The Danish beer giant recently launched its five-year SAIL’27 strategy, a program designed to capture long-term growth opportunities for the company and drive organic revenue growth of 3-5%.
This includes honing its portfolio to find growth opportunities both in beer and beyond beer: with CEO Cees ‘t Hart explaining the four key categories the company is targeting.
1. Step up in Premium
The premium category is growing three to four times fastest than mainstream beer, according to ‘t Hart, with the momentum in the category being demonstrated across Carlsberg’s regions.
“Historically, our business has been built from local power brands and consequently skewed towards mainstream. Therefore, we have a gap to close in several of our markets. We see this as a significant opportunity.

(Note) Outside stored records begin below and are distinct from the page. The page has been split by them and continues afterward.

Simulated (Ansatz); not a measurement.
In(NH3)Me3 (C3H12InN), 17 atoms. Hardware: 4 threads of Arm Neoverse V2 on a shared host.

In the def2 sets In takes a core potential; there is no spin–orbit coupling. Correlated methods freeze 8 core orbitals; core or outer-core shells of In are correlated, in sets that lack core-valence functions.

“We have an attractive, diverse brand portfolio and liquids and the right tools to allow us to really step up and improve our performance in the premium category. We will sharpen our approach to how we develop and grow premium brands. This includes a higher level of differentiation versus core mainstream brands in terms of sales execution, value management, marketing investments and resource allocation.”
One thriving area in premium and is the company’s craft & speciality category, which has delivered average annual volume growth of 11% and increased its share of beer revenue from 7% in 2016 to 14% in 2021. Leading the premium portfolio is 1664 Blanc, which has grown by more than 15% per year to more than two million hectoliters.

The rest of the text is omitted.